The Parsonage mentioned above is noted on OS maps from 1860s as being on Beacon Hill.  HER 18864 states that J Norden’s map of 1595 shows a beacon in this area, though this is not verifiable. Milne’s map of 1791 names Beacon Hill clearly.  The Marchwood Wikipedia entry reports that signals from here could reach both eastern and western ends of the Isle of Wight, but the link to the source of that statement is no longer valid.  Visibility is now obscured by woodland.

Based on theories detailed by Ivan D Margary HER 29695 notes that the Roman road from Dibden to Lepe might run through the Marchwood Lodge grounds.  An online diagram shows that road being close to Beacon Hill.  Other authorities have alternative views.

Our Trail on path 8 goes south from the end of the drive past Dunclagh, on a hedged track and then through a copse, to the land farmed by the Dovey family at Birchlands.  
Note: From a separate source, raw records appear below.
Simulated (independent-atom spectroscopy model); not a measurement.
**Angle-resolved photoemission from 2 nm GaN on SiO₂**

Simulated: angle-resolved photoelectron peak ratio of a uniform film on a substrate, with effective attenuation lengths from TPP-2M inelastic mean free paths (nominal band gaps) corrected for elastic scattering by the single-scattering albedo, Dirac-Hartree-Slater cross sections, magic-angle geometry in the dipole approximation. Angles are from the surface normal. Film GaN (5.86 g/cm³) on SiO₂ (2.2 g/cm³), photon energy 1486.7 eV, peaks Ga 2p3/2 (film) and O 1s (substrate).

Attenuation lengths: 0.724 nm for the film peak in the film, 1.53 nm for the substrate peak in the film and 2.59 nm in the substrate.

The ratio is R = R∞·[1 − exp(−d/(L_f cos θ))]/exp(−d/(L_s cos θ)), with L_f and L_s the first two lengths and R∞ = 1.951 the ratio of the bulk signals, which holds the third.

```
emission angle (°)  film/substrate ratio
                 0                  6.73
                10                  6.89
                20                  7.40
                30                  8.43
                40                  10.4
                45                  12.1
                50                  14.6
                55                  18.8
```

Documents at the Hampshire Record Office indicate that the freeholders of Birchlands Farm until at least the early 1900s were the Bishops of Winchester.  Richard Parke is noted as an occupier of the farm in 1789.  Census returns from 1851 record farmers with small holdings of 10 to 20 acres and just one of 95 acres. There were changes in the tenancies at each census until the Ghey family took over the major holding from 1881 to at least 1911.  Birchlands Farm with 205 acres and 6 cottages was put up for sale in 1945.  More research at the HRO and the New Forest Centre on the land holding could complete the historical picture.

The Dovey family run a “Red Tractor” certified, mixed farm and are very conscious of the need for sustainable, accountable agriculture.  They do have concerns about irresponsible walkers with uncontrolled dogs and anyone straying from the designated rights of way.  Though their slurry pit is well fenced they do worry that they could be liable if mindless trespassers fell in. 

The greater part of path 7 is marked on the Milne map of 1791, Greenwood in 1826, and the Tithe Map of 1842.  The southern loop of the trail on that path runs through the farmyard and then north on path 9 to rejoin 7 for the leg back across the big field under the pylons to the southern tip of Fir Copse.  Path 7 then continues north east through the copse, past the Home Farm and bends to the west in woodland on path 16.  Just before that junction you may be able to see the lake through the trees to your right.   At the end of 16 there is a track linking back to the driveway past Dunclagh to Twiggs Lane.